Why men would rape out of boredom

(Boredom!)

and why a woman,

or a man,

need to be taught a lesson

stressing

what?

What lesson has been taught?

That someone has been caught or bought?

that life is fraught,

so do not dream of what you could be, or brought

about with books and words and second thoughts?

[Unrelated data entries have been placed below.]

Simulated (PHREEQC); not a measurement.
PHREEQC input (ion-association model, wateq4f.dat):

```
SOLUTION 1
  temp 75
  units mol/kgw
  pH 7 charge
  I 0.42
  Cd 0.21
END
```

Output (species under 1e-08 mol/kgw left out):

I wonder who could hurt a child,

can their minds ever be reconciled—

the dreadful deeds and daily doings,

the demons in their souls?

no controls, no goals

lives brutal and bleak

do, die, never speak.

Do they never dream of a goddess glowing

her tresses silver and flowing,

or wonder how to converse with a bird?

heard their songs in morning air

happy to be alive, aware?

Where does the wonder go?

Does anybody know?

 

I spend days writing,

then sighting and fighting–

yes, more of that dreadful prose,

correct the errors, insert a phrase

(my eyes glaze)

then I wonder—

isn’t it time for some wine?

so we go, sit near grapes in the sunshine,

enjoy the beauty of the day

stay

as chatter and music play

in waves around us.

We drink wine,

red and luscious

(no, don’t rush this)

loving it,

loving you

I lift the glass to my mouth

I look at you, and I sigh.

wonder how and why we found each other

created two astonishing daughters

enjoyed days of blues skies and laughing waters,

realize I have found the music and the poetry

in life, in you, in birds, and trees

And though I cannot sing with birds,

I can wonder, dream, and write these words.

 

 

31 thoughts on “Work, Wine, and Wonder

  1. And so the mind ruminates. I too look at the actions of people sometimes and wonder how such a thing could ever come to be. ( Ok, every day actually.) We are lucky in so many ways. Here’s to cats and birds and moons and stars and the humans who share our lives…(K)

  2. I will be so relieved when you are free from the clutches of “sighting and fighting
    more dreadful prose.” Fortunately you have cats and birds and husband and wine to balance out some of this craziness.

    To the wonder of life!

  3. CATS!!!!!!!!!!! They light the spirits, for sure. There is a poem in Doll God about a murderer, and to write that poem I had to inhabit that the mind of a cold-blooded killer. What I discovered is something akin to boredom–a dullness and deadness of the spirit that feels like boredom where the afflicted will do anything to make himself feel alive. SCARY THAT.
    Are you finding any of that in the rape stuff?

    • Thanks, Luanne. I will have to go back and look at that poem.
      I was reading an article on what they call “streamlining”–gang rape in S. Africa. Men will plan to rape a woman (sometimes the girlfriend of one of them) out of boredom or to teach her a lesson for not behaving the way they think she should. It’s chilling. And the bus driver in India who thought the woman who was gang-raped (and died) on the bus was asking for it. And Brock Turner blaming his behavior on the party culture at Stanford. . .

  4. Ha! I loved how you ended your lovely, wondering poem with wine. 😀 The fun and joyful photos say it all…. “When holding wine makes me wonder…. why I ever want to hold anything else?”

    Aw, your sweet cats!

  5. What incredible synchronicity — I am currently reading “Mozart’s Starling” (by Lyanda Lynn Haupt), musing on exactly the same thoughts–conversations with birds, and, in Haupt’s words, the notion that “the earth and its beings are extravagantly wild, full of unexpected wonders. It is time to turn from our textbooks and listen to the birds.”

    This is a lovely poem. You capture so beautifully the things that ground us in love, that help us live in a world that is sometimes so horrifyingly unlovely.